Understanding PALP: Prompt Aligned Personalization of Text-to-Image Models

Isamu Isozaki
11 min readFeb 17, 2024

--

To understand this paper, let us first talk about personalization methods' challenges. The main competition of this paper is techniques like Dreambooth, Custom Diffusion, and Textual Inversion where we tune our model to adapt to a new concept. Now then what was the main limitation of these techniques? To understand this let us first see how we evaluate these methods

Evaluation

There are 2 main metrics used to evaluate personalization techniques. The first one is image alignment which measures how close our generated image is to our input images. The second is text alignment which measures how close our image is to our prompt! For both of these, we use a model called CLIP by Open AI which is trained to give the maximum value if an input text and an image correspond to each other

So for images, we put in an image from one side and another image from the other side and we measure the similarity and for text, one of those images just becomes text. There has been research on curious phenomena called the modality gap discovered by “Mind the Gap: Understanding the Modality Gap in Multi-modal Contrastive Representation Learning” at Stanford where text and image latents have a gap between them

which led to the official repo on these evaluation metrics called “clip score” to multiply the text alignment by 2.5.

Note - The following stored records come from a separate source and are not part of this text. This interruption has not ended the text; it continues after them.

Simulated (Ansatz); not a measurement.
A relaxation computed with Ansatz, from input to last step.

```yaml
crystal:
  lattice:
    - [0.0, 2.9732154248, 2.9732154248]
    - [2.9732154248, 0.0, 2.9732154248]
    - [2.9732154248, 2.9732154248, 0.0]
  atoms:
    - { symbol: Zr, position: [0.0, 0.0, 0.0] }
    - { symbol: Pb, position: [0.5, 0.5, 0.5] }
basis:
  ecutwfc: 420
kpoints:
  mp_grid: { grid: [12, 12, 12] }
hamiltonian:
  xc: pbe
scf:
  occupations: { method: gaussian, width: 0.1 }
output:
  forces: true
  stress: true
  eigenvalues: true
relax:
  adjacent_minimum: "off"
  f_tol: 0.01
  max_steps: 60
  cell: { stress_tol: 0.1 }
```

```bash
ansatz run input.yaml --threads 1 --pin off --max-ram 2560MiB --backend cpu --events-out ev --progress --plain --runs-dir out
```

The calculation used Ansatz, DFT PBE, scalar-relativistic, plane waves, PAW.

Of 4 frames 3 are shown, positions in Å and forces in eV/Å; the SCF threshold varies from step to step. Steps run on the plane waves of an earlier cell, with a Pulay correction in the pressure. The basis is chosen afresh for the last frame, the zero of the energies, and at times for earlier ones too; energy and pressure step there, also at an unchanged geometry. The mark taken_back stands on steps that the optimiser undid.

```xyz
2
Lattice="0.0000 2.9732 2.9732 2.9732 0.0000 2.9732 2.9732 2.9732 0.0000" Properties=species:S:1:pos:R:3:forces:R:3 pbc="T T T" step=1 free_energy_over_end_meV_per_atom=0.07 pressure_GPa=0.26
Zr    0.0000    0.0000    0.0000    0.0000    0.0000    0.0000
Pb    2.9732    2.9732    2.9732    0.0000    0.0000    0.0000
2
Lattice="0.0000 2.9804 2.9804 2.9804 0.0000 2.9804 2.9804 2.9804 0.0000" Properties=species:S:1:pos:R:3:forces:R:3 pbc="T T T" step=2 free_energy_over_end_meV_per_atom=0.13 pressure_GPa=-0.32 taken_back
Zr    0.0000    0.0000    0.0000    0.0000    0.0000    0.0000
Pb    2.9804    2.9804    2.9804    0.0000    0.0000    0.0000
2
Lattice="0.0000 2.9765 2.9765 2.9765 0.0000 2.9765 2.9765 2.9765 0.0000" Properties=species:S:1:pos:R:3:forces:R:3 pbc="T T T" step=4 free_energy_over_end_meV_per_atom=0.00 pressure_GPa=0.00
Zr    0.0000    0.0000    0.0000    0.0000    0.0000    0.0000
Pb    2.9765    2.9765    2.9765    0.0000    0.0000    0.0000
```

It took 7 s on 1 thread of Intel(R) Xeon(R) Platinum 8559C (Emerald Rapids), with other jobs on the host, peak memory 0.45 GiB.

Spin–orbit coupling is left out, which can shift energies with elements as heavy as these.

Now that we know how we evaluate these models, how do tuning techniques do in this landscape? Usually, we are left with a tradeoff.

How do traditional techniques do?

Now, the two main techniques that are the “classics” in this space, in my opinion, are Textual Inversion and Dreambooth.

Textual Inversion

Textual Inversion is arguably the first customization method that allowed low-compute customization of diffusion models on just a few images. This technique is focused on inverting a given input image into a token in the input text using gradient descent. There are minor issues here that training takes a long time of 3000 steps of training which are hours of wait time.

However, more importantly, while the output image can be similar to the input sample when we do a textual inversion-based technique, we consistently get low textual alignment in that the output image doesn’t follow the prompt. Here’s a table of evaluation in custom diffusion demonstrating exactly this

Dreambooth

Dreambooth was arguably a completely opposite technique to textual inversion which managed to arguably turn out to be way more successful. The main idea was why not just train the entire model to fit the concept?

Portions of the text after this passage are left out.